By Carla Zanoni | October 7, 2010 9:35pm | Updated on October 8, 2010 12:28pm

By Carla Zanoni

DNAinfo Reporter/Producer

INWOOD — Residents and members of a local community board sent a message to Columbia University saying it can build a sports complex in Inwood — but only if the school agrees to be a good neighbor.

Community Board 12's land use committee approved Columbia's application Wednesday to waive zoning and design requirements that were standing in the way of the school's plan to build a 47,500-square-foot sports complex on its property at Baker Field.

The waiver seeks to bypass a zoning requirement stating that the school must set aside 15 percent of its land for public use.

In response, the board attached a stipulation requiring that the school provide benefits to the community in exchange for the complex, and also address the crowds, noise and bright lighting issues residents say have plagued the existing sports complex.

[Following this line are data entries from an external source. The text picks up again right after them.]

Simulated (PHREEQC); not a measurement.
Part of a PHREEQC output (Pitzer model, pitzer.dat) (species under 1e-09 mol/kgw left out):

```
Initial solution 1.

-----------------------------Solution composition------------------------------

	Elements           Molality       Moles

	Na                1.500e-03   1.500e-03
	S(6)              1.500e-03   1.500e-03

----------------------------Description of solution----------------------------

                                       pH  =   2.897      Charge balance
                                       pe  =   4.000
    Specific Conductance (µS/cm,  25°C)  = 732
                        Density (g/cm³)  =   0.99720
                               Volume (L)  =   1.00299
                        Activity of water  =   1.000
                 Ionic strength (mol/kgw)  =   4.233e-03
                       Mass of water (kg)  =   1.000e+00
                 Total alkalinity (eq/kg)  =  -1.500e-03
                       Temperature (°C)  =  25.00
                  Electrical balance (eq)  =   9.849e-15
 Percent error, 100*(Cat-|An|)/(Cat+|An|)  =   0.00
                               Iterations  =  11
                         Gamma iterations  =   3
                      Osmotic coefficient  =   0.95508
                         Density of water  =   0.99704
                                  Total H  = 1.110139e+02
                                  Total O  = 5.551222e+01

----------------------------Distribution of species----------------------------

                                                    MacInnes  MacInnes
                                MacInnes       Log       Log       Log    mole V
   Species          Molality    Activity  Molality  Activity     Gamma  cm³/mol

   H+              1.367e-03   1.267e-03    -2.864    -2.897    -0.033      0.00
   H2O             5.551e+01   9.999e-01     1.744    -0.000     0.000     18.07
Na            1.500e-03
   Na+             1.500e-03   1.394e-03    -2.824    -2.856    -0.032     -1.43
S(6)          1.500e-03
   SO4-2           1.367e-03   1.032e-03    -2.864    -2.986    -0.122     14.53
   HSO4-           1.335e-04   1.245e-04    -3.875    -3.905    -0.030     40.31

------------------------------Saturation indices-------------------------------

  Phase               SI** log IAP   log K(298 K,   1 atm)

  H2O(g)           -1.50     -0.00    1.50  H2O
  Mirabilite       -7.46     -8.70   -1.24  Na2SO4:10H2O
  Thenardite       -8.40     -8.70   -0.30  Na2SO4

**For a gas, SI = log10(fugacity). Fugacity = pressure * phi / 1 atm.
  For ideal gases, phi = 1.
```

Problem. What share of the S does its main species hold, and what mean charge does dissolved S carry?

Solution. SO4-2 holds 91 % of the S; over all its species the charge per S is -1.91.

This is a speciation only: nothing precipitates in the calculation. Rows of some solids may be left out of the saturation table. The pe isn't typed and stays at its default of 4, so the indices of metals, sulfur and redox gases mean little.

"This is good," Board 12 member Liz Ritter said during the meeting, "but it doesn't go far enough."

Joe Ienuso, Columbia's executive vice president of facilities, told the board that he was aware of many concerns from the community and reassured residents that the school was addressing the issues.

"We are in a relationship together," he said. "We're not going away."

Most Inwood residents who spoke at the meeting were not opposed to the university’s plan to build on the site, but said the school must meet certain terms in order to get their full support.

Requests centered on the resolution of longstanding sources of tension in the community, such as bright stadium lighting on 218th Street, traffic congestion, and noisy air-conditioners and heating vents.

Residents also requested educational opportunities for neighborhood children and adults, and additional security in the area, including at Inwood Hill Park.

"I'm very happy to work with you," 15-year Inwood resident Carolyn Hoare told Ienuso during the meeting. "We just want to see results."

The community board will vote on its resolution Oct. 26 before submitting a recommendation to the City Planning Commission by the end of the month.

The commission will then vote on the application that, if approved, will head to the City Council for a final decision.